Low pressure control was evident over the entire country at the beginning of the week. A prominent trough has developed over the coastal plain from north to south, from the Kunene to the Orange. This trough broadened into a dispersed low pressure band slowly migrating to the Botswana border while slipping southward at the same time.
This system acted as an effective conveyor of moist, warm air from Angola. The airflow followed the customary trajectory from north to south advecting moisture over the interior. As the whole system drifted slowly towards the east, it swept the country with sporadic rain from the Kunene region right down to the Karas Region.
Since the bias was in the west, the most persistent, medium intensity falls occurred along the escarpment or within about 100 km from the escarpment on the central plateau. Towards the middle of the week, the north to south airflow has advected substantial moisture into the mid levels converging in the south-east along the Kalahari Gemsbok border, also producing scattered but substantial falls in the Karasburg district. For the first half of the week, the South Atlantic high pressure cell was far out at sea but displaced to the north with its core in line with Oranjemund. At this latitude, it rapidly advanced towards the continent, its outer rim at 1016mB making landfall during Wednesday night. This advance of the high drove a frontal system which brought the first winter rainfall to the Western Cape.

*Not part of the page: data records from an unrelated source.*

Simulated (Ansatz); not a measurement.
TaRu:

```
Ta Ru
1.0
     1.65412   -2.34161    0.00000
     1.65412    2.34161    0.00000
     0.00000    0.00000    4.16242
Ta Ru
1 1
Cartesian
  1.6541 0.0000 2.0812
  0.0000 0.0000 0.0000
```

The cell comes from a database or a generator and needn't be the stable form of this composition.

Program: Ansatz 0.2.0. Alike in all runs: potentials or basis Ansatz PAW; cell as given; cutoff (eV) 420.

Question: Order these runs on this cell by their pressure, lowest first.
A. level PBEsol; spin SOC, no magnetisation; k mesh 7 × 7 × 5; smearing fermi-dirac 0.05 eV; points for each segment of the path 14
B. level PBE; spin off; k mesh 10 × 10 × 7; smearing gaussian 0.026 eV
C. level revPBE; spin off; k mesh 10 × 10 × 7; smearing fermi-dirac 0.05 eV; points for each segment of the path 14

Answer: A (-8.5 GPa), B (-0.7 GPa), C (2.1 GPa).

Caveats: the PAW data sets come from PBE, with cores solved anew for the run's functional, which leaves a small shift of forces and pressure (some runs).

The speed at which the high migrated was noticeable in the rapid clearing of cloudiness on Thursday and Friday. However, the high was not very intense with only a small, restricted core at 1024mB. This core remained far offshore.
The Cape frontal systems typically consists of two driving elements, the advancing South Atlantic high pressure cell and a low pressure vortex immediately south of the high’s leading (eastern) edge. Between these two cores, one stable, one very unstable, a high pressure ridge develops which is the leading face of the front. Ahead of the front, windy conditions reign and the airflow is from north to south. After the front, stable, cold, dense air follows with the airflow from the south west. That is why winter cold fronts always start in the south-western corner at Oranjemund before gradually spreading north and west.
The frontal system is visible on satellite images as a clearly demarcated line. To the south and the west, the skies are clear, and to the north and east, cloudiness remains, as indeed was the case on Thursday morning when a bank of strong clouds still remained east of the convergence line running more or less from Ondangwa through Etosha and Otjozondjupa to Mata Mata.
We are at the end of the rainfall season. Even if conditions were favourable for some rain next week, the overall synoptic bias shows high pressure control. The South Atlantic high pressure cell which entered Namibian airspace from the west on Wednesday night, continues to control the weather over the southern half of Namibia. Night will be cooler to cold and the skies will be clear over the weekend and into next week.
However, as the high shifts to the east, a low pressure system again develops in the Kunene region slowly moving down the coastal plain from north to south. In Angola, low pressure conditions remain over the interior with a strong anti-cyclonic circulation. This drives the low pressure system along the coast steadily to the south, again creating a substantial pressure differential between the interior of Botswana and the Namibian coastal plain. This leads to windy conditions next week over the Kavango and Owamboland. The closer to the escarpment, the more windy.
These conditions will slowly engulf the rest of the country south of Etosha. However, the core of the next approaching South Atlantic high is displaced far to the north, in line with Walvis Bay. Thus high pressure conditions will be dominant over most of Namibia. Subsequently, very little precipitation, if any, is expected despite the presence of a mid level trough.